SCOTT SIMON, host:
Salim Ahmed Hamdan has been on trial at Guantanamo this week. He was once Osama bin Laden's driver. He has been charged with conspiracy and providing material support for terrorism. His trial has been described as the first war crimes trial since World War II at Nuremberg. But the war and trials of 1945 are not the same as 2008. In addition, it has taken three Supreme Court decisions to determine how these trials would proceed.
Andrew McBride wrote amicus briefs for the U.S. Supreme Court in support of the government. He's a former Justice Department official and federal prosecutor who handled military and national security matters for the Department of Justice in the first Bush administration. Andrew McBride joins us in the studio. Thanks so much for coming in.

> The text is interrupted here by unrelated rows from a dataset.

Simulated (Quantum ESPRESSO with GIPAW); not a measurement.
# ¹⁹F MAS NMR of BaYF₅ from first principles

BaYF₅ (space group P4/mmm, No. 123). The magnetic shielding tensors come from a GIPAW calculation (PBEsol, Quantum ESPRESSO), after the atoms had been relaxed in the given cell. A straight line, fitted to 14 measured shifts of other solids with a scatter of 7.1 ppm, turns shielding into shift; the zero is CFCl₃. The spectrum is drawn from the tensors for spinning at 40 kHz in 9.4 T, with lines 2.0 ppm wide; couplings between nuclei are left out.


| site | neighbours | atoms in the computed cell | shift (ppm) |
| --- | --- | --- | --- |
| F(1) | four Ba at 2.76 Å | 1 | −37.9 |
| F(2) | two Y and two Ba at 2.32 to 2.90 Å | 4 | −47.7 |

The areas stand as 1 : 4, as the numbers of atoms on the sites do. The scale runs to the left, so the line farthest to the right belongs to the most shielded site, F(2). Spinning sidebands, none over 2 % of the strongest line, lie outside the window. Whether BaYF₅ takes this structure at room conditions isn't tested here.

Mr. ANDREW MCBRIDE (Former Assistant U.S. Attorney): Great to be here, Scott. Thank you.
SIMON: Two terms have been out there this week, war crimes and enemy combatants. Explain them in terms of the context of Guantanamo in this week's trial.
Mr. MCBRIDE: Well, war crimes are violations of either treaty or what is known as customary international law. A classic violation of the laws of war would be waving the white flag and then picking up your guns and shooting. And the idea goes back hundreds of years that war, to be just, has to be prosecuted in a certain way. In this particular case, the conspiracy charges against Mr. Hamdan arise from two violations of the laws of war, really. One is conducting military operations out of uniform, and the other is targeting civilians directly. And that's exactly what al-Qaeda did.
Now, Mr. Hamdan is not charged in any way with participating directly in 9/11, but with aiding the conspiracy by being the driver to Osama bin Laden, by driving weapons around to various locations. And so in the law of conspiracy, someone can aid the conspiracy - be a cog, if you will, in the machine - without being involved in all the other parts of the conspiracy.
SIMON: Let me ask you about another case that's brought some attention. Omar Khadr, a Canadian, who's charged with throwing a grenade at U.S. soldiers in Afghanistan. He was 15 at the time. Now, how was that a war crime?
Mr. MCBRIDE: Throwing a grenade at the enemy in and of itself is an act of war, you know, not a war crime. I think this administration has taken the position that if you are an adherent of al-Qaeda, and then you act on behalf of al-Qaeda against the forces of the United States, you are an enemy combatant, and that is a violation of the laws of war.
Because al-Qaeda itself was an organization dedicated to the violation of laws of war. I mean, al-Qaeda's purpose is to attack civilians - it is an irregular army in that sense - which is what leads to all the questions, I think, the difficult questions, about many of the individuals detained in Afghanistan. Are they rug merchants, or were they central to al-Qaeda's operations in Afghanistan?
SIMON: There was a man who died this week, Dinko Sakic, in Croatia. He'd been convicted of war crimes because he ran a concentration camp in Croatia, carried out the torture and slaying for inmates. I think people understand, yeah, those are war crimes. Do you have any concern that by using this broad definition of war crime, it's going to diminish the concept of what a real war crime is?
Mr. MCBRIDE: I think at some point, there is a danger there that - but for Salim Hamdan, I think, it's proper to charge him. And the evidence will tell us whether he is guilty of a true war crime, whether he was knowledgeable and involved and was not just a driver, but a bodyguard and a confidant and an aide-de-camp. So I don't think on its face, the indictment or the charges against Hamdan tell us that the government is stretching too far. Let's see what the evidence says.
SIMON: Now, this kind of warfare, to your mind, makes it difficult to draw some of these distinctions effectively?
Mr. MCBRIDE: It's not a war where there's a nation state on the other side who will capitulate and will sign a treaty of peace. You know, there's not going to be any Versailles Treaty, there's not going to be any Treaty of Paris. And so how long can these individuals be held?
SIMON: Would it have undercut the government's legal case if they'd been treated as POWs in any way?
Mr. MCBRIDE: I think it might have strengthened the government's case because, you know, there were 400,000 POWs held in the United States at one time or another during World War II, Italian and German troops. None of them had judicial rights. But of course, the difference between a POW and an enemy combatant is the enemy combatant is suspected of some violation of the laws of war. The POW is simply a soldier doing his or her duty.
SIMON: Yeah.
Mr. MCBRIDE: And a POW must be released upon the conclusion of the conflict. An enemy combatant could be held at the close of the conflict to face a military tribunal for violation of the laws of war.
SIMON: Andrew McBride, partner with Wiley Rein in Washington, D.C. Thanks so much.